The NEA Working Group on Analysis and Management of Accidents (WGAMA) held the eighth Computational Fluid Dynamics (CFD) for Nuclear Reactor Safety Applications (CFD4NRS-8) workshop virtually on 25-27 November 2020.
The CFD4NRS workshop is held biennially to present scientific advancements in the use of CFD for nuclear reactor safety. This year's event followed the format and objectives of its predecessors in creating a forum whereby numerical analysts and experimentalists exchanged information in the application of CFD to nuclear power plant safety and future design issues. It attracted more than 100 participants and featured four keynote lectures, 16 sessions and 51 papers.

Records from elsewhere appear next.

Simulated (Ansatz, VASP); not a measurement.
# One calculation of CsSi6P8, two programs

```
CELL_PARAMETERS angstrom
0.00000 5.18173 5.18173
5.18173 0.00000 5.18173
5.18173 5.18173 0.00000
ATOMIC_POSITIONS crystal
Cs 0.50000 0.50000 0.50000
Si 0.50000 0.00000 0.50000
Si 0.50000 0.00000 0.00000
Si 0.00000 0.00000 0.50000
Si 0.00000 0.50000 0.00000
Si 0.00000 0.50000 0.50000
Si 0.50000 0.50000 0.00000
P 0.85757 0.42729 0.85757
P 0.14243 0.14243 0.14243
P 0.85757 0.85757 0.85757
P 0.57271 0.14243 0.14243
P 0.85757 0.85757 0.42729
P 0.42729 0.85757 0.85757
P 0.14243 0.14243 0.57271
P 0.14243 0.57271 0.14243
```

The workshop programme highlighted i) experiments aiming at providing CFD-level validation data, including local measurements (multi-sensor probes, laser-based techniques, etc.); and ii) single-phase or multiphase CFD simulations with a significant focus on verification and validation, in connection with nuclear safety issues, including critical heat flux, pressurised thermal shock, pool heat exchangers, passive-systems design, advanced reactor design, boron dilution, thermal fatigue and containment flows.
Other active fields of research and development discussed at the workshop included fluid-structure interaction, particle-laden flows and code coupling. Uncertainty quantification in computational fluid dynamics was also addressed.
Workshop participants concluded that CFD is continuously evolving and demonstrates large capabilities and promising uses for nuclear reactor safety. CFD codes have already been widely utilised to support the reactor design process and they are now also being used in the framework of reactor safety studies. While single-phase flow applications have reached global maturity, more efforts are still needed for advances to be made in CFD modelling of two-phase flow. Further work is also needed in developing high accuracy validation databases and advanced instrumentation, as well as more complex methodologies that also include uncertainty quantification.
International co-operation is key to mastering CFD, its capabilities and limitations. The NEA Working Group on Analysis and Management of Accidents (WGAMA) continues to advance the scientific and technological knowledge base for computational fluid dynamics to ensure high standards of nuclear reactor safety worldwide. The group plans to organise the next CFD4NRS workshop on 24-26 May 2022 in College Station, Texas, USA, hosted by Texas A&M University.